Ooh, I dunno. Sounds a bit extreme to me. Could result in hundreds of Social Security lifestyle editors being laid off and reduced to living on Social Security.
Anyway, the winner of the SAVE Award gets to meet with the president to discuss his or her proposal. The proposal then gets submitted to a committee for further discussion on whether to set up a committee to discuss discussing it further. But, unlike the Superfriends’ Supercommittee, the lunch expenses are cheaper.
What with the proposal to use the nearly two centuries of budget savings from the end of the War of 1812 to fund the construction of high-speed monorails and the plan to turn the Social Security Administration’s in-house glossy into an in-house virtual-glossy, it’s no surprise that the president himself has got the deficit-reduction fever. On Wednesday, he signed an executive order “Promoting Efficient Spending” — and ending government waste. Just like that! According to Section Seven:
Agencies should limit the purchase of promotional items (e.g., plaques, clothing, and commemorative items), in particular where they are not cost-effective.

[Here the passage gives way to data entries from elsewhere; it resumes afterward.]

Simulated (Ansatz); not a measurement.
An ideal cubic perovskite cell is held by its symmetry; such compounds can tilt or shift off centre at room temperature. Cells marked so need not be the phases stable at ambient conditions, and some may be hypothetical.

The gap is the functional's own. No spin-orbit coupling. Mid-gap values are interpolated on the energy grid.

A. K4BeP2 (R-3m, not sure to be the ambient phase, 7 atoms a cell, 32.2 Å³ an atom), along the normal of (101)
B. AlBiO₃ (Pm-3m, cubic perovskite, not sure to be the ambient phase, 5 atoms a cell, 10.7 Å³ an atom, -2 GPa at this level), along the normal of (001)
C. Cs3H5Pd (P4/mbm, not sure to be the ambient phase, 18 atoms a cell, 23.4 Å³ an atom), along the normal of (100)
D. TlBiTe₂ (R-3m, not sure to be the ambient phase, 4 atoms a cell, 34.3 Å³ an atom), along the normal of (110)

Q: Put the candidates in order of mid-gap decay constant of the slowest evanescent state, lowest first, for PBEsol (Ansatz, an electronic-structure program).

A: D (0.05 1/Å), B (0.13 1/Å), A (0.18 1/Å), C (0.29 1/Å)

Sounds like someone’s seen one amusing Janet Napolitano bobblehead too many at the DHS holiday party. About to stick in one of those giant commemorative plaques on the side of the road saying “These next three miles of single-lane scarified pavement brought to you by the American Recovery & Reinvestment Act”? Don’t even think about it.
Fresh from launching the war on tchotchkes, the administration then proposed a 15-cent tax on Christmas trees in order to fund a federal promotional campaign to promote the sale of Christmas trees. Possibly Commerce Department research showed that there’s a dramatic fall-off in the sale of “holiday trees” round about December 26 every year, and Obama figured a little stimulus surely couldn’t hurt. He was forced to rescind the proposal, presumably after an ACLU chum pointed out that settling the Bureau of Christmas Tree Promotion lawsuit would wipe out all the budget savings from the French and Indian Wars.
Meanwhile, as these ruthless austerity measures start to bite, the government of the United States continues to spend one-fifth of a billion dollars it doesn’t have every hour, every day, every week, including Thanksgiving, Christmas, and Ramadan.
Beggars belief. "To watch [this administration] in action is to watch the endless subordination of important long-term issues to the demands of urgent trivia."
The quote is from 'Yes Minister-- Party Games. The humour is dry and seems to have flown in under the radar for @JoeW1, but I'm sure Mr Steyn gets the reference. Maybe humour doesn't translate well.
What bad thing did we as Americans do to be cursed by the Karma God with this deaf, dumb and blind administration? And surely, whatever it was, we've paid for it by now? Maybe the savings from ending our torture will pay for the next stimulus!
"And surely, whatever it was, we've paid for it by now?"
Umm, actually that's the problem. No one alive today will be able to say it's paid for by now.
While I haven't finished reading "After America" (or as I call it "The Black Hole from Which Hope Can No Longer Enter and We Can't Escape"), what I have read makes me enjoy these relatively lighthearted columns all the more even if I do detect a slight note of sarcasm.
OK, who am I kidding. The sarcasm is part of the enjoyment.
We abandoned our responsibilities:
1) fiscal
2) familial
3) historical
4) moral
We have no government armed with power capable of contending with human passions unbridled by morality and religion. Avarice, ambition, revenge or gallantry would break the strongest cords of our Constitution as a whale goes through a net. Our Constitution is designed only for a moral and religious people. It is wholly inadequate for any other...........John Adams
"What bad thing did we as Americans do to be cursed by the Karma God with this deaf, dumb and blind administration?"
A good question, with a simple answer. What we did to deserve this administration was vote it in. President Obama is what Clinton and Bush were, and what Gore, Kerry, and McCain would have been--the president we deserve.
Dems are always going to push tax & spend policies so not sure why anyone would think that an appointnment to the 'Super Committee' would change that?
Maybe they're shooting themselves in the foot. As we saw with the media this week, the law of unintended consequences can work both ways ... External Link
Not sure we get to take the credit for the savings incurred since the end of the French and Indian Wars, since we were still british at the time. But I'm sure if you contact the Cameron government, they'll be happy to amortize their deficit reduction efforts since the fall of Quebec and the disbandment of Rogers' Rangers.
Of course, then you run into all sorts of problems with the indigenous poulations of "First Nations", seeing as the French and Indian wars witnessed the Last of the Mohicans. Except, of course, in that Land of Extinct Indian Tribe Casinos, Connecticut, where the Mohegans and the Pequot (wiped out in the Seventeenth Century), both have tax free havens for laundering foreign drug monies.